There were even rumors of disreputable local guides being in cahoots with the bandits, leading their own groups into ambushes and then abandoning them. But things have changed a lot, and while every guide book warns travelers not to hike any volcano alone, robberies now are almost unheard of.

“There have been no robberies on the volcanoes that I have heard of in at least two years,” said Rafael, who was also my guia on Pacaya.

A big reason, Ridenour said, is that the Guatemalan government finally has realized the value of the tourist dollar, and thanks to pressure from local residents, turned Pacaya into a national park, with certified guides and a small visitor’s center – little more than a cement block building – at the trailhead.

“It’s much safer now,” said Ridenour of Pacaya, “and the police are a lot more helpful. They won’t even take a bribe now, that’s how much corruption has been curbed.”

As for myself, I wasn’t sure Pacaya was going to be as exciting as Fuego, even though it’s been in constant eruption since 1965. I figured if the average couch-potato could make the climb, this would be little more than a pre-packaged “McHike,” catering to so many of those camera-toting, sun-blocked pseudo-tourists that get carted around on air-conditioned buses and “interact” with nature by looking at it mostly through tinted glass. “That was nice,” I imagine them saying as they return to their gated, four-star resorts to sip margaritas by the pool. Yanquis, the locals call them. You know them better as Americans.

I picture a day at the zoo, not the safari I was hoping for. Boy, was I wrong. Yes, the climb up Pacaya is as easy as advertised, but its popularity is not so much in the effort as in the reward. Watching the two smokestacks rain down fiery new earth while you can feel the heat of the volcano on your face makes Pacaya not a mere zoo, but a safari where you actually get out and pet the lions!

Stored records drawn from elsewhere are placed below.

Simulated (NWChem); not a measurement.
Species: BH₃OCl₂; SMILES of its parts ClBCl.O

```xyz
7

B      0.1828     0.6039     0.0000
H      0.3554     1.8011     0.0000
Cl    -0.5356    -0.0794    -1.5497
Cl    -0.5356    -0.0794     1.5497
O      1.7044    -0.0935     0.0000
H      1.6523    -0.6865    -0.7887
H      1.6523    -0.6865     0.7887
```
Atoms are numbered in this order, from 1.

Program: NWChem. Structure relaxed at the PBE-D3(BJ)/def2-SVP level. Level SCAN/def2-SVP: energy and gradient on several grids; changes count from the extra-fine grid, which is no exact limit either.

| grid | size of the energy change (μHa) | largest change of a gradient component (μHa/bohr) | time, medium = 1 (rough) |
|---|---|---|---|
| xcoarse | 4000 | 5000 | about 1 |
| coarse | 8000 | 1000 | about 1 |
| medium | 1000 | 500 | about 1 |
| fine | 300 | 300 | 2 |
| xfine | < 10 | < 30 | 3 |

After we eat lunch, numbed into an unfazable trance by the raw beauty unfolding at our feet, Pacaya burps up a couple of particularly dangerous fireballs and our guias finally yell, “Vamonos,” and with hesitation we begin to head back down. On the way, we pass a group of ascending tourists who as yet have no idea what awaits them.

As we near the parking lot, Pacaya lets out a roar that can be heard for miles. I look back at the rim expecting to see tourists scurrying for cover. But there they are, still standing side by side, snapping away.